Flood mapping is one of five interconnected pieces of residential flood risk management, said Matthew Godsoe, director of the resilience and economics integration division at Public Safety Canada, during the recent CatIQ Connect webinar.

The Task Force on Flood Insurance and Relocation, announced in November 2020, is working on a Canada-wide estimate for flood hazard and flood damage, said Godsoe.

The other four pieces of residential flood risk management are:

  • insurance
  • strategic relocation
  • a review of the Disaster Financial Assistance Arrangements
  • a review of the national disaster mitigation program, which is under a two-year review ending in March 2022.

The task force, including representatives of the Insurance Brokers Association of Canada and the Insurance Bureau of Canada, recently worked with different levels of government to pull together engineering and regulatory flood maps.

“Where we did not have those high-resolution, engineering-level maps, we purchased three global flood models from Aon Benfield, KatRisk and from JBA,” Godsoe said June 10 during CatIQ Connect’s quarterly webinar, produced by Catastrophe Indices and Quantification Inc. “[We] undertook a process of calibrating those against the regulatory maps, so that we could say something intelligent about how accurate they were in comparison to the regulatory maps, [and] to enable us to better describe the level of uncertainty in those estimates.”

The task force also procured address point data and attribute data for all residential properties across Canada. Along with six possible flood insurance models, the task force is handing off the engineering and regulatory maps to an actuarial sciences team that will study them this summer and fall, said Godsoe.

“This has given us very good insights into the total amounts of cost and how they are distributed across pluvial, fluvial, and coastal flood risk,” he said. Also, the process has shown where those total amounts of cost “are distributed [geographically] across jurisdictions, and in which large scale municipalities or rural areas.”

Fluvial flooding occurs when water levels rise in lakes and rivers, the Insurance Bureau of Canada reports. Pluvial (or surface water) flooding happens as a result of heavy rainfall either overwhelming the municipal storm drain system, or from rain falling on hillsides that are unable to absorb the water.

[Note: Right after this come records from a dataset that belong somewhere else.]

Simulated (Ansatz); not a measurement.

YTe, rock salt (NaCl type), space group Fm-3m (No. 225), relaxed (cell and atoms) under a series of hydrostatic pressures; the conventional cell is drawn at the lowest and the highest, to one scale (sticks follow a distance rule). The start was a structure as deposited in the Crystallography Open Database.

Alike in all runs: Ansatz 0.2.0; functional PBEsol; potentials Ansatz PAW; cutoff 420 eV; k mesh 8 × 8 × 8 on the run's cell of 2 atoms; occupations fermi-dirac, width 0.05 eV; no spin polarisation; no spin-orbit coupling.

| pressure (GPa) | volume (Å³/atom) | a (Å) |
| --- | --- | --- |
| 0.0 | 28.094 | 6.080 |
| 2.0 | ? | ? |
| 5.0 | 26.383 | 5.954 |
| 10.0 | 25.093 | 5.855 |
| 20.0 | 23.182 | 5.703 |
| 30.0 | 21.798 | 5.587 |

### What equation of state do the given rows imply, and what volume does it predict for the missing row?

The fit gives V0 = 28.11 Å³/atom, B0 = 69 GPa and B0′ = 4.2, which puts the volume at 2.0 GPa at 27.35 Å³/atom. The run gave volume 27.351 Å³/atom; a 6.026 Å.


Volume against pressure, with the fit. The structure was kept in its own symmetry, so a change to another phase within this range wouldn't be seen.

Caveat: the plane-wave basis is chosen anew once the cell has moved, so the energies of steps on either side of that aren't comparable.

The Task Force on Flood Insurance and Relocation is aiming is to have a “statement of fact report” in order to get a common understanding of flood exposure across country in a given year. It will also examine ways for Canada to create low-cost insurance for residents at highest risk of flooding. The goal is for the statement of fact report to be presented to deputy ministers and made public by spring of 2022, Godsoe said during CatIQ Connect.

An audience member asked Godsoe about coastal flood risk.

“Within one of the models we purchased, we have a full coastal flood damage assessment set,” said Godsoe. “We have been using that to cost out the flood risk. The modelling [for coastal flood risk] is just not quite as mature, but we do have a very significantly annual coastal risk based on the models that we have so far.”

The scope of the insurance scheme under consideration, which is intended to enable affordable coverage for high-risk homes, would include the three big sources of flooding (pluvial, fluvial and coastal), said Godsoe.

“The estimates for coastal are a little bit more rudimentary. The fluvial estimates are really solid and the pluvial ones are quite good.”

Another CatIQ attendee asked whether the flood models factor in defence measures.

“Where there are really big defence structures, and where we don’t have regulatory maps, we have gone through and spot-checked many of those areas,” replied Godsoe.

Generally speaking, regulatory maps do account for large flood defence structures such as the Red River floodway in Winnipeg, Godsoe suggested.

“Unfortunately, for smaller-scale dams and smaller-scale flood defence measures, we do not have a single data layer that we are able pull into the models. So we suspect that many of those things are not currently covered in the modelling approaches.”